# 8.4: Curvilinear, Multivariable, and Multivariate Regression

- Page ID
- 290636

A straight-line regression model, despite its apparent complexity, is the simplest functional relationship between two variables. What do we do if our calibration curve is curvilinear—that is, if it is a curved-line instead of a straight-line? One approach is to try transforming the data into a straight-line. Logarithms, exponentials, reciprocals, square roots, and trigonometric functions have been used in this way. A plot of log(*y*) versus *x *is a typical example. Such transformations are not without complications, of which the most obvious is that data with a uniform variance in *y *will not maintain that uniform variance after it is transformed.
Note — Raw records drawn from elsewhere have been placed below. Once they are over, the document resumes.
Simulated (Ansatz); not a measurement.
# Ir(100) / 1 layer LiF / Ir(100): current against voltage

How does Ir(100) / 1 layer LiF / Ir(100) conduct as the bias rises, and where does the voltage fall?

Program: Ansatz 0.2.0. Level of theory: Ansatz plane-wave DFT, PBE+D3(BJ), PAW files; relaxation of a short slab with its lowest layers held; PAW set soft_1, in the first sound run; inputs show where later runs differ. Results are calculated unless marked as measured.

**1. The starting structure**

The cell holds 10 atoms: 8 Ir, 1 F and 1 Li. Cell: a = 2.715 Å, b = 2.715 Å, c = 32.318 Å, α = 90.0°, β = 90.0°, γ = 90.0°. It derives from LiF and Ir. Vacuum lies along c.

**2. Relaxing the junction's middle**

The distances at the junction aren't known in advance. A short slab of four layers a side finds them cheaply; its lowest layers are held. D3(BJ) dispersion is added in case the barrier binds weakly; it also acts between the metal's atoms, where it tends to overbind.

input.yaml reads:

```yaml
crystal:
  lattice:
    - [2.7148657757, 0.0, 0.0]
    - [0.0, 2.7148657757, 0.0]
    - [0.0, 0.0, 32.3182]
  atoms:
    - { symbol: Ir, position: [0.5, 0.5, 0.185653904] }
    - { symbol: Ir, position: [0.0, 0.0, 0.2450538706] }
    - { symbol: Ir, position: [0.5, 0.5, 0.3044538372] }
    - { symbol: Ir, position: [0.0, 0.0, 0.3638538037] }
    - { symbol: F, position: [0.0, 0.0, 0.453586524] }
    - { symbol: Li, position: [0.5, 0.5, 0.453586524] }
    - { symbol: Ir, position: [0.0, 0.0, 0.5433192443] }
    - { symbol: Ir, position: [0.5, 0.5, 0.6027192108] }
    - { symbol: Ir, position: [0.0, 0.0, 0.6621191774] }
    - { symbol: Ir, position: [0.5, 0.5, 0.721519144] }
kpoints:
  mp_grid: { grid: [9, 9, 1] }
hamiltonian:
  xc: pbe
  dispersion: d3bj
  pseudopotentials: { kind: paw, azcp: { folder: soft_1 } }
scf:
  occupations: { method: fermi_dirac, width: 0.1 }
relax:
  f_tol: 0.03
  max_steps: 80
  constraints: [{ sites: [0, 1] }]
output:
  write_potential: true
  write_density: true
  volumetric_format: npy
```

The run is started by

It is worth noting here that the term “linear” does not mean a straight-line. A linear function may contain more than one additive term, but each such term has one and only one adjustable multiplicative parameter. The function

\[y = ax + bx^2 \nonumber\]

is an example of a linear function because the terms *x *and *x*^{2} each include a single multiplicative parameter, *a *and *b*, respectively. The function

\[y = x^b \nonumber\]

is nonlinear because *b *is not a multiplicative parameter; it is, instead, a power. This is why you can use linear regression to fit a polynomial equation to your data.

Sometimes it is possible to transform a nonlinear function into a linear function. For example, taking the log of both sides of the nonlinear function above gives a linear function.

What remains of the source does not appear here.